The John Edwards for president campaign rolled into Missoula Montana yesterday, with Governor Brian Schweitzer introducing the candidate. Nearly 700 people showed up at the evening event held at the University of Montana. It's a rare event to have a presidential candidate from any party show up in Montana, which holds its primary in June of an election year, one of the last primaries in a presidential election season. But Governor Mitt Romeny has already visited the Montana at the state's republican convention last spring, and Governor Schweitzer's endorsement is viewed as a valuable commodity with western democrats on the move.
Long viewed as "fly over country" Montana's three electoral votes have only gone for two democratic presidential candidates in the last fifty years; Bill Clinton in 1992 and Lyndon Johnson in 1964, although Michael Dukakis gave a good showing in 1988. Republican presidents and presidential candidates have made a point of stopping by much more frequently than democrats, and Dick Cheney has visited way too often from his neighboring home state of Wyoming. John Edwards is the first democratic candidate to visit since the the 1970s.
Matt Singer and Jay Stevens have more details at Left in the West. Singer also notes that Chris Cillizza of the Washington Post speculates on who will recieve Governor Schweitzer's endorsement, and why western governors are being courted much more avidly than in previous elections.
Govenor Schweitzer says that if he had to endorse today, it would be for fellow western governor Bill Richardson, a personal friend. But Schweitzer notes that he agrees with Edwards on the influence of lobbyists. More from Schweitzer in the Washington Post:
Edwards "says out loud what I say every day here" when it comes to the overpowering influence of lobbyists on the legislative processs. "Lobbyists are not the fourth branch of government," said Schweitzer. "They don't run the government, but they act like they do."
The Missoulian covers the event in detail here.
Some choice quotes from Edwards in the Missoulian article:
"No more secret prisons ... no more torture," he said.

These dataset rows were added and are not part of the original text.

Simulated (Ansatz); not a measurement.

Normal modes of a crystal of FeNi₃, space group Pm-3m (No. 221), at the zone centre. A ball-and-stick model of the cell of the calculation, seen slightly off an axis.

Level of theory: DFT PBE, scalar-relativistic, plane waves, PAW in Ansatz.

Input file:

Moments later, he said: "It's amazing I have to say that."
More on Iraq:
The war, he said, needs to end.
"We don't need a surge in Baghdad, we need a surge in New Orleans," he said after noting foreign news headlines that belittled the government's response to Hurricane Katrina.
Americans, he said, need to "be patriotic about something other than war."
Hopefully, this will not be the last visit of a democratic presidential candidate to Montana this election season, although it will be hard to win the state's three electoral votes. But with Howard Dean's fifty state strategy, at least we will not give up without a fight!